A second guideline is that your clothing and accessories should not detract from your message. We've all noticed a speaker with HUGE earrings, or fluttering fabrics , or a necktie that speaks louder than the message itself. Although we're in the age of wash-and-wear clothing, we still need an iron now and then. A word about buttoning your jacket: do it. Some style analysts have said that an unbuttoned suit jacket makes you look approachable. Buttoned looks better. Convey approachability by your nonverbal behavior, not your clothing, especially if you're wearing a double-breasted jacket (one with a double row of buttons in the front). Try to look the part you want to play.
What you do speaks louder that what you say. Remember the Mehrabian percentages: visual is 55 percent, verbal is 38 percent, and words are 7 percent. At this point, let's say that you have the proper dress angle figured out. Now what? What else goes into the visual picture you are trying to create?

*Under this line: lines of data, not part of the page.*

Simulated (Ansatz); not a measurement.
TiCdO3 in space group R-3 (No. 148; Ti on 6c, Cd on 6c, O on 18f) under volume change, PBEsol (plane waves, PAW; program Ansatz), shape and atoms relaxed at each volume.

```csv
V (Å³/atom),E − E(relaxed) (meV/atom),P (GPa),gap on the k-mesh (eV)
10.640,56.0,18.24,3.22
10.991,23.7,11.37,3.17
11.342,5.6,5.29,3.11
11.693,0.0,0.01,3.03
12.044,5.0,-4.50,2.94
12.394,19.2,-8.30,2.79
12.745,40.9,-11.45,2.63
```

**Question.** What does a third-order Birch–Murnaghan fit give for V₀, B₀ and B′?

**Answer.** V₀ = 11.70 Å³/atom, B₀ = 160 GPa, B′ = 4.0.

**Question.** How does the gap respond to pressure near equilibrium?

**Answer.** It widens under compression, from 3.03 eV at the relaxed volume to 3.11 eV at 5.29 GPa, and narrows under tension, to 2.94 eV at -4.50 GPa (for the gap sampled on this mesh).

Good posture conveys presence. Straight shoulders and back look like you mean business, but don't go overboard here. Standing "at attention" while speaking may not work well either. Strike a balance. Try to move confidently and purposefully. If you've planned your meeting well, you should know exactly what you need to do prior to the meeting and what your goals are during the meeting, so this lends credence to your movements. Don't stand in one place; walk out into your audience occasionally. If you wish to plan this, make one point standing in one spot, the second in another, and the third in another. If you're using overheads and need to stay near the projector, leave one on for a while, step out in front of the projector, and deliver your supporting material from there. Don't pace or sway from side to side just to create movement. People get dizzy if you pace back and forth during meetings.
The final set of appearance indicators center on your head, face, and eyes. Of these, most important are your eyes. Obviously, if your head is buried in your notes, eye contact with the audience is limited, so practice enough that you can do major parts of your talk without notes. Use note cards preferably. If you must use sheets of paper, glance at them only briefly and maintain eye contact. Don't look at the ceiling or the floor or above the heads of the crowd or just at the people who nod their heads and smile at you. Look at one person in the audience for about five seconds or until you've finished the phrase or sentence or thought, and move on to another person, maybe across the room. Then choose someone else. (Saying their names while you're doing this is especially riveting.) You're creating a series of one-on-one conversations in doing this, which makes people feel you understand them and have their best interests at heart.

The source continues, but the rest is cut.